I think alignment has historically had poor feedback loops, though IMO they’ve improved somewhat in the last few years, and this conceals peoples’ wildly different models and ontologies that make it very hard to notice when people are completely misinterpreting one another. You can have people like Yudkowsky and Hanson who have engaged in hundreds of hours, or maybe more, and still don’t seem to grok the other’s models. I’d bet that this is much more common than people think.
In fact, I think this whole discussion is an example of this.
This was quite recent, so Ronny talking about the shift in the counting argument he was using may well be due to discussions with Quintin, who he was engaing with sometime before the dialogue.
I think this Q/A pair at the bottom provides evidence that Even has been using the parameter-function map framing for quite a while:
Question: When you say model space, you mean the functional behavior as opposed to the literal parameter space?

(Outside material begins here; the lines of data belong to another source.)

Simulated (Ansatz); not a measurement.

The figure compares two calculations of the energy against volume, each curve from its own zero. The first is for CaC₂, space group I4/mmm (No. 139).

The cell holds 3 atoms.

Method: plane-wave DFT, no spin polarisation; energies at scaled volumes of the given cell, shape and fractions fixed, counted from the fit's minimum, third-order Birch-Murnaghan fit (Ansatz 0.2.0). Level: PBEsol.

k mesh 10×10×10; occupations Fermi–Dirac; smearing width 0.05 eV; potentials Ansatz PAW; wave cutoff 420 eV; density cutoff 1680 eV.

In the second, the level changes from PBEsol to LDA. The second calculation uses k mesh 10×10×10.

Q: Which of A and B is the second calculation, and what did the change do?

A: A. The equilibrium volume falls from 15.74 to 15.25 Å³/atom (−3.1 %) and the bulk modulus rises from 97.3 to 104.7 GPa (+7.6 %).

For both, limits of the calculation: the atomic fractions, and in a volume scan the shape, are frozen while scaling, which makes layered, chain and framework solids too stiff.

So there’s not quite a one to one mapping because there are multiple implementations of the exact same function in a network. But it’s pretty close. I mean, most of the time when I’m saying model space, I’m talking either about the weight space or about the function space where I’m interpreting the function over all inputs, not just the training data.
Though it is also possible that he’s been implicitly lumping the parameter-function map stuff together with the function-space stuff that Nora and Quintin were critiquing.
Isn’t Evan giving you what he thinks is a valid counting argument i.e. a counting argument over parameterizations?
Where is the argument? If you run the counting argument in function space, it’s at least clear why you might think there are “more” schemers than saints. But if you’re going to say there are “more” params that correspond to scheming than there are saint-params, that looks like a substantive empirical claim that could easily turn out to be false.
From my perspective, it’s very frustrating to hear that there (apparently) are valid counting arguments but also they aren’t the obvious well-known ones that everyone seems to talk about. (But also the real arguments aren’t linkable.)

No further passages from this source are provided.